Oh dear! Looked at the web site for the dog rescue centre and I was done in! Saw all those little doggy faces so desperately needing homes, that I really, really, really, couldn't leave Gus there. Plus if I had taken him there, it is more than likely that I would have come back with at least one homeless mutt. So I need to steer clear of that place, and Gus does to. We are going to keep him. The Universe has brought him to us, and with him comes a fresh challenge to add to the many other challenges we have at the moment. The Universe certainly wants to keep us busy!

I think he is a troubled little dog. After all, he has had three other owners who for various reasons passed him on. We want to do good by him and we don't want to let him down. So off to the vet next week for de-balling, then lots of fussies for him, and lots of lovings. No doubt he will pinch a blog space to tell you all about his woes shortly!

Self sufficiency update: well, there isn't any! Update I mean! Because it has been raining, and we have been busy with work. No excuse I know! But nothing happening on the food growing front. Unless: Farmer Michel called round for his money (he ploughed and grassed two of our fields last weeked) and arranged to keep an eye on the fields to see if they needed any particular sort of attention.

Also, Lester went off with Bruno last Thursday to meet a man who had a vineyard and who was digging up loads of vines together with their supporting poles. Bruno came back with sixty, and Lester was keen to go get some yesterday, but was too tired to do so. Instead, Bruno and Lester went onto our river beach and cut into logs the trees we rescued from the bridge a couple of weeks ago. Good that they did, as the river is starting to rise and soon the logs will be either back on the bridge parapet again or off down the river to somewhere else. So I guess I can give you a vague update about self sufficiency. Oh and plus we are still using our potatoes and I haven't had to buy any for three and a half months. And we have just finished our onions. Felt quite mortified when I had to buy some the other day. So feel a tinge of guilt about our lack of recent efforts at producing our own food, but there is always next year.....

Signing off for now, and hoping that your week ahead runs as smoothly as it possibly can.

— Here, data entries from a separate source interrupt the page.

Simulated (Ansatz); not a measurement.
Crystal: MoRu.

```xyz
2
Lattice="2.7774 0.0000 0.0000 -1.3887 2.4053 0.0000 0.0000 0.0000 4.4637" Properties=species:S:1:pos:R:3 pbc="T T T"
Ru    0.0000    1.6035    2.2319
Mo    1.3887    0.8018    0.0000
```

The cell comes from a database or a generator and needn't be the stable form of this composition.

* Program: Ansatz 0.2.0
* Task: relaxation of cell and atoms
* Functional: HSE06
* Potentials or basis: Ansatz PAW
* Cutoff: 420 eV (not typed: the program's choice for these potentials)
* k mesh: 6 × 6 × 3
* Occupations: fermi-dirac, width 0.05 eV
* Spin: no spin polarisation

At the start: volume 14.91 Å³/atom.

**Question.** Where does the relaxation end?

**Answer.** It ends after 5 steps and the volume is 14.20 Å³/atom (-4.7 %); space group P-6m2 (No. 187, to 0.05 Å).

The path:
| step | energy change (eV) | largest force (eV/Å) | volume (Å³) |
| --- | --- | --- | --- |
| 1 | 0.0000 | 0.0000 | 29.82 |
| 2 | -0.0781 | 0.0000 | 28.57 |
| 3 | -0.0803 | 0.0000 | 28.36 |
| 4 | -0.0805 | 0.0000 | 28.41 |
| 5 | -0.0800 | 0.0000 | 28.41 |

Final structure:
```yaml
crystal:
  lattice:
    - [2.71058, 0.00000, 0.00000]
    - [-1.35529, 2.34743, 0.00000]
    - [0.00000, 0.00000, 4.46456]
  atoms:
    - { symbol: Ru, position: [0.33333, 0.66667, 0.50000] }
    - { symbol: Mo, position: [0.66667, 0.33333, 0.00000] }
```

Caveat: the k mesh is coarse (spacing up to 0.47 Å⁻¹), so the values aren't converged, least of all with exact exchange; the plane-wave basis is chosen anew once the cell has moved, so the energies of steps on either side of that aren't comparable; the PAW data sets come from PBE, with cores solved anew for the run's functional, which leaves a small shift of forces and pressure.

Sending you blessings from Labartere.....

Saturday 10 October 2009

Don't Quit

I have posted this up for 'Slouching Past Forty' (a fellow blogger) to read. I have these words printed out and put into a frame which is hung within eyesight of my PC, and I thought they might help her, and others, who are struggling with trying to make headway in their life. They might inspire you as well. By the way, I did not write this poem!

Don't Quit:

When things go wrong, as they sometimes will,
When the road you're trudging seems all uphill,
When the funds are low and the debts are high,
And you want to smile, but you have to sigh.
When care is pressing you down a bit,
Rest, if you must - but don't you quit.

Life is queer with its twists and turns,
As every one of us sometimes learns,
And many a failure turns about
When he might have won had he stuck it out;
Don't give up, thouguth the pace seems slow -
You might succeed with another blow.

Often the goal is nearer than
It seems to a faint and faltering man,
Often the struggler has given up
When he might have captured the victor's cup.
And he learned too late, when the night slipped down,
How close he was to the golden crown.

Success is failure turned inside out -
The silver tint of the clouds of doubt -
And you never can tell how close you are,
It may be near when it seems so afar;
So stick to the fight when you are hardest hit
It's when things seem worse....

And to make you smile:

Dear Lord.

I'm thankful for all the food you're giving me.
Thank you for the fish, the snails, the crabs, the shellfish & the seagrass.

But also thank you that I haven't been eaten yet by the bears, the whales, the coyotes, the sharks or by a strange specie called homines.

Thank you Lord'.

(I found this photo and little poem out on the Internet ages ago, and the link I made a note of no longer exists, so if you are the owner of this piece, thankyou..... it always makes me smile)

Thursday 8 October 2009

Gussy has a fright.

Well it wasn't the hugest of frights, but for a little doggy such as Gussy, it was quite big.

So on our walks through the maize fields we pass a field of big white cows, of various ages and with various sizes of babies. Gus being Gus is very interested in these cows, but the thought of explaining to the farmer why his herd stampeded out of their field has ensured that Gus always remained on the lead whenever we passed them. Explaining in English is just about do-able. Explaining in French isn't. So on lead he stays.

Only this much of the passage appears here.